Jane Sybilla Fordham studied fine art (painting) for four years at Middlesex and Brighton, after college she set up the prestigious Red Herring Studios in Brighton with a few friends which is now celebrating it's twentieth year.
She has had a diverse career exhibiting paintings, installations and theatre set design in the UK and abroad. For the past ten years she has been working in the public art arena, commissioned by companies such as McAlpine construction company, the C.E.O. of Kimberly-Clark in Dallas, Texas and local authorities in the UK including two pieces that contributed to the civic award winning Brighton seafront development.
In 1995 she studied traditional Italian mosaic installation under Felix Cecconi and continues to expand on her considerable range of skills using technologically advanced materials combined with traditional techniques.

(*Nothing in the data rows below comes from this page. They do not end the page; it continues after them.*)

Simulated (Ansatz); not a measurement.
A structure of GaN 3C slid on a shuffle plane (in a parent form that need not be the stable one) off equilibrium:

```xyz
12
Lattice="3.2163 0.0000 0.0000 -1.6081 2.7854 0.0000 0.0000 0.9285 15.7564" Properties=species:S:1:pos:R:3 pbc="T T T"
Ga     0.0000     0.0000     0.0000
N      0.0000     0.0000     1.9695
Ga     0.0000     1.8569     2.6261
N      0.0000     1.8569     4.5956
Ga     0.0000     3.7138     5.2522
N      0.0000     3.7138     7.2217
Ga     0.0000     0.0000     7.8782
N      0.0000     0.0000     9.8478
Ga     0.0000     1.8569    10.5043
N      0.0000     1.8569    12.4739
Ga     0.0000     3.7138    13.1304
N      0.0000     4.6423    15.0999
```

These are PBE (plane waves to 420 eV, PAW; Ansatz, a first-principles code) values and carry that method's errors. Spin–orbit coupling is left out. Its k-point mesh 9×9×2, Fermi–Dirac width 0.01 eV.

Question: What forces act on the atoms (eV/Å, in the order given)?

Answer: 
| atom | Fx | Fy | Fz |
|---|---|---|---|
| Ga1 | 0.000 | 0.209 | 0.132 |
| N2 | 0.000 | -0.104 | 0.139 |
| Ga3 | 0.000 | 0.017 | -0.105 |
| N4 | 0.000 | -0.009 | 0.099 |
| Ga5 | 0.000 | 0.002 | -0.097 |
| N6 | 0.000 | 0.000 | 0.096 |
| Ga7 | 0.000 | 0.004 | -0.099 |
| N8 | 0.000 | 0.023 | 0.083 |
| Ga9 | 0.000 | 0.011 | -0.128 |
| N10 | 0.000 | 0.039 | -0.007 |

Jane's painting has been a constant throughout her various public art work over the years and as she says it is 'the source of all my ideas, it is where I think'. Her paintings have been commissioned by Anita Roddick for the launch of the body shop's Bergamot and Hemp ranges, and by Fiachre Gibbons, arts correspondent for the Guardian.
I paint in oil on wood, I also make public art pieces in mosaic and stone to commission, increasingly I find myself being drawn ever more strongly back towards the intimacy and immediacy of painting.
In my paintings of figures I try to capture the essence of the moments of wondering, a timeless place of aloneness, waiting and searching. They are universal portraits, not a specific person but a familiar feeling at the centre of us all.
Some of the portraits take the guise of imaginary still-lifes, the human presence emerges from the atmosphere surrounding and imbued within the objects lingering like an atmosphere from a dream. As when treasured possessions take on the essence of the treasurer.
I make paintings in groups of four or five, surrounding myself with them all at once in the studio, circling back to them repeatedly until the atmosphere is right. The experience is not dissimilar to being in the intimate presence of friends at dinner. I converse with the paintings through the paint; their characters emerge with continued attention.
The texture of the oil paint is rich and luscious in contrast with the worn wood surfaces I use, the wood often suggests a tabletop on which a scenario takes place amongst the cups, fruit and bowls. They are unframed pieces, the uneven quality of the wood finish is an integral part of the work. The work should be considered and hung as an object as much as a painting.
There are invocations of the spirituality of icon painting, of the contemplative symbolic archetypes of the tarot in my work, these are areas to which I feel an affinity.